Cornered
David Corn announces that he has "solved the Not-So-Great Mystery of the Second Novak--at least in part:"
Luskin, according to sources close to Viveca Novak, was a longtime source of hers, not a close friend (as has been wrongly reported).Well that's good to know. It was not a social engagement, it was an official, job-related interview. Then as a good reporter, she most certainly took notes in between highballs that she turned over to her editors about a meeting with the lawyer of the man who was going to let her colleague go to jail. I'm sure they came in handy when Time, Inc. was spending millions to defend itself in court.

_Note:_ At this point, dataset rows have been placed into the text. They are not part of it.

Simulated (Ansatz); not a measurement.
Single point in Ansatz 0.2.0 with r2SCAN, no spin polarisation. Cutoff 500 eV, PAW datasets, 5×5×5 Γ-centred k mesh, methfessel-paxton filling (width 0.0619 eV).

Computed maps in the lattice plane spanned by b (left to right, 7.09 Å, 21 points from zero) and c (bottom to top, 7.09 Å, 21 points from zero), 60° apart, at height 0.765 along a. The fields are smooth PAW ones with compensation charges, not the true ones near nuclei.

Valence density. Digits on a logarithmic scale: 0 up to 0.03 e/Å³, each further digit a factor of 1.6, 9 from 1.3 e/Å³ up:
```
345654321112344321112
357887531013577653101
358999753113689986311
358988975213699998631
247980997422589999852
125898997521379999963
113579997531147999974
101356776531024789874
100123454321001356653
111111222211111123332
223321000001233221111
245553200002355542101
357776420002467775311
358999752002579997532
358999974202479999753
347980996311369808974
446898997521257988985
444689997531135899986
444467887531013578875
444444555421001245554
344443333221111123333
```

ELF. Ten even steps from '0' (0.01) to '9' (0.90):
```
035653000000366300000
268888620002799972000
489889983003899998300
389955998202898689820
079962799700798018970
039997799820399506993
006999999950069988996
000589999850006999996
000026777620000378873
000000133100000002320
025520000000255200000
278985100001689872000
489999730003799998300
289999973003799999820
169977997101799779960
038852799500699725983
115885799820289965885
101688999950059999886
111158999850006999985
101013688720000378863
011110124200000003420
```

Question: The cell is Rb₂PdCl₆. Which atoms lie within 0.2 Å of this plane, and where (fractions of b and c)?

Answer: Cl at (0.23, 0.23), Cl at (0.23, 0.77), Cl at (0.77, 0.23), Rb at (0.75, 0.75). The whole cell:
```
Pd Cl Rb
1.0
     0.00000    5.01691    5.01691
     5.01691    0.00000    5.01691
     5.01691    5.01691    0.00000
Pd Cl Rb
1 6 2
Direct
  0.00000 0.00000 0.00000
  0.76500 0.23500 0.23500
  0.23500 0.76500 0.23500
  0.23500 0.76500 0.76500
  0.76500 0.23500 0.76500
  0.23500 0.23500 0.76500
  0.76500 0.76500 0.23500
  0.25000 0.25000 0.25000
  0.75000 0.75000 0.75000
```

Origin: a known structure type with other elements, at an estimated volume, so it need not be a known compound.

Now, according to completely trustworthy sources close to Viveca Novak, this is what happened. Novak wasn't trying to tip off Luskin or to help him. During a conversation, Luskin said to Viveca Novak that Rove had never spoken to Cooper about Valerie Wilson. Novak instinctively pushed back, in the way many a reporter would challenge a source whom he or she believes is spinning or lying. "She assumed that Luskin was giving her BS," one close-to-Novak source says. "And she replied with something along the lines of, 'This is not what I hear.' She assumed that Luskin did know about the Rove-Cooper conversation and that she was not telling him anything he did not already know."Maybe if they'd been a little better friends she might have told him that her meeting with Luskin took place "over drinks" in February, 2004 before he went out on a limb defending her.
(snip)
I've known Viveca Novak for close to 20 years, and this all squares with my nothing-but-positive impression of her. (Interest disclosed: I used to regularly play basketball with her husband, a career labor lawyer, whom I always had trouble guarding.)
I guess she's better friends with Jim VandeHei.